Relations between ministers and OCI's Pat Hickey plummet amid doping and ticket scandals
Relations between the Government and Irish Olympic bosses have dramatically deteriorated amid a row over doping and the growing ticket scandal that has shattered our international standing.
Embattled Sports Minister Shane Ross will hold showdown talks with the Olympic Council of Ireland (OCI) tomorrow, having already refused to express confidence in its president, Pat Hickey.
Mr Ross yesterday cast doubt over the OCI's ability to conduct an independent investigation into the ticket-touting scandal that has resulted in the arrest of Irishman Kevin Mallon.
But the Irish Independent can reveal that the tensions between the Government and the OCI date back weeks before the Games began.
Sources say Mr Hickey was opposed to a decision by the Government to sign up to an anti-doping pledge that involves 18 other European countries.
A spokesman for Mr Hickey last night confirmed that he was opposed to the proposal from the Danish government.
"The OCI was made aware of the letter in question after it had been published and Pat Hickey expressed his opinion that it was not an official communication from the EU as it was not signed by all 28 members.
"This was the only engagement the OCI had with other stakeholders in Irish sport," the spokesman said, adding that the OCI "does not have the mandate to seek to influence other stakeholders in Irish sport on such matters of government".
Despite being told of the OCI president's opposition to the move, Minister of State at the Department of Sport Patrick O'Donovan signed up to it.
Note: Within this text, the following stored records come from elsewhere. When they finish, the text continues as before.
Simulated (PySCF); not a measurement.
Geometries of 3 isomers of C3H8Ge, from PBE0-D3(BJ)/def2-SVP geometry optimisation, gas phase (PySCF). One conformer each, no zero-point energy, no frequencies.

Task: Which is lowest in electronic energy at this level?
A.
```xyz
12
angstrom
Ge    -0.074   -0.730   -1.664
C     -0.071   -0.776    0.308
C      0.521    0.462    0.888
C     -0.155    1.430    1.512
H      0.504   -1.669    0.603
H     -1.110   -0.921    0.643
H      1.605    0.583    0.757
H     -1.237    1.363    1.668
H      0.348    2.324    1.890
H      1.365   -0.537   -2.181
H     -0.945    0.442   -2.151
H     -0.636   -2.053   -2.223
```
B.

Well-placed sources have confirmed that Mr O'Donovan was warned by officials that such a move would "not go down well" with the OCI and in particular with Mr Hickey, who did not meet the minister when he arrived in Rio.
But last night, the Fine Gael minister said the Government was "fully committed to protecting the clean athlete" and that this position would not change.
"If someone has a problem with our position on doping, then tough, it will not be watered down," Mr O'Donovan told the Irish Independent.
He said he had a responsibility to be accountable to both the taxpayer and the Oireachtas, adding: "There can be no hiding in terms of doping."
The Government, he said, in conjunction with Sport Ireland, would initiate a post-Olympics summit involving European countries to discuss how to respond to doping in sport.
Asked if he had been told of Mr Hickey's opposition to signing the pledge, Mr O'Donovan said he did not wish to discuss "who said what to whom".
Meanwhile, Mr Ross yesterday declined to say whether Mr Hickey was "suitable or not suitable" for the role in light of the ticketing scandal.
But he again stopped short of initiating an independent investigation and said a "journalist" could potentially be placed on the OCI's investigation body.
Read More: Three-man OCI team is set to investigate
Such is the level of farce, it has also emerged that the Irish ambassador to Brazil, Brian Glynn, did not get accreditation to the Games because he was not in the company of either the Taoiseach or the President.
An OCI spokesman said this was in accordance with rules laid down by the International Olympics Committee.
Separately yesterday, PRO 10 Sport - the company at the centre of the controversy - said it had fully complied with the authorities. A spokesman for the company said the tickets held by Mr Mallon were to be "made available simply for collection by Irish and other European customers" in Rio.